The United States Supreme Court recently decided a case that calls into question the legitimacy of all the disability decisions made by Social Security Administrative Law Judges (ALJ’s). In Lucia v. Securities and Exchange Commission (SEC), the Supreme Court ruled that the manner in which the SEC appointed ALJ’s was unconstitutional. The Court’s reasoning is a bit complicated and beyond the scope of this blog post. The bottom line, however, is that at least the ALJ’s who work for the SEC did not and do not have the authority to render their rulings.
Does Not Directly Address Social Security
Lucia does not directly address Social Security ALJ’s. People smarter than me will be parsing every word of the decision to see what it means for Social Security. If the consensus is that the Social Security ALJ’s, like the SEC ALJ’s, are not properly in their positions, the floodgates of chaos will open wide.
Every Decision Ever Voided?
Every single Social Security ALJ decision could be, in theory, voided. Those Social Security disability applicants who are getting benefits could lose them. All the applicants who lost are likely to demand a new hearing. All the winners and losers, thus, for Social Security cases decided by an ALJ could be entitled to a new hearing. Social Security is overwhelmed by its current caseload.
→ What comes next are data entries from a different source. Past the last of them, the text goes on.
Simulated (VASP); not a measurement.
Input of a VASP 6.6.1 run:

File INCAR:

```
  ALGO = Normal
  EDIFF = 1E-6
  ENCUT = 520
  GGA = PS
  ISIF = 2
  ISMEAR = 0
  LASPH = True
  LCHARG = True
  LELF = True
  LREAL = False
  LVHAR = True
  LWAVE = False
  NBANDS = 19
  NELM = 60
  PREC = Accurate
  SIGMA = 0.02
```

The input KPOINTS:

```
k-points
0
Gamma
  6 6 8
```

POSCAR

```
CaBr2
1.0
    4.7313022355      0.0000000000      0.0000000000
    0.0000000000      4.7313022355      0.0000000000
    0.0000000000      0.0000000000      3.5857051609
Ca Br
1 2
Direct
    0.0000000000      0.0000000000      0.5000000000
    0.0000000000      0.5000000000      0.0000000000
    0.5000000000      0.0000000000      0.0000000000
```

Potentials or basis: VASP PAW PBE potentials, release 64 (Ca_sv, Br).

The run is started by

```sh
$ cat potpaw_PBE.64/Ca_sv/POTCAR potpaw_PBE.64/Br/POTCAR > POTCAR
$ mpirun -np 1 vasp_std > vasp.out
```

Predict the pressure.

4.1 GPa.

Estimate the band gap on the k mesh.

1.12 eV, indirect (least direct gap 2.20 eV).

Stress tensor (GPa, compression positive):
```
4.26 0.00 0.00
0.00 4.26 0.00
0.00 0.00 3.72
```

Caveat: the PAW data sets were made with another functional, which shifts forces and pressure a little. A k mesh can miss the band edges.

There is no possible way the agency could ever rehear all those cases. And that could only happen after Social Security appoints all-new ALJ’s in a constitutionally-permissible manner. Right now, I’m not sure anyone knows what that even means.
An Executive Order May Help
President Trump issued an executive order changing the way future ALJ’s will be hired. Now, each agency will select ALJ’s. This differs from the way Social Security ALJ’s have been hired in the past. This may or may not fix the Lucia problem going forward. But, it does not address the legitimacy of those ALJ’s already hired under the old system.
Stay Tuned For More
I would not do anything about Lucia yet. This will all get worked out eventually. But, for now, there is a real danger that the entire process of ALJ’s hearing Social Security disability cases could come undone.
I will post updates as they come in.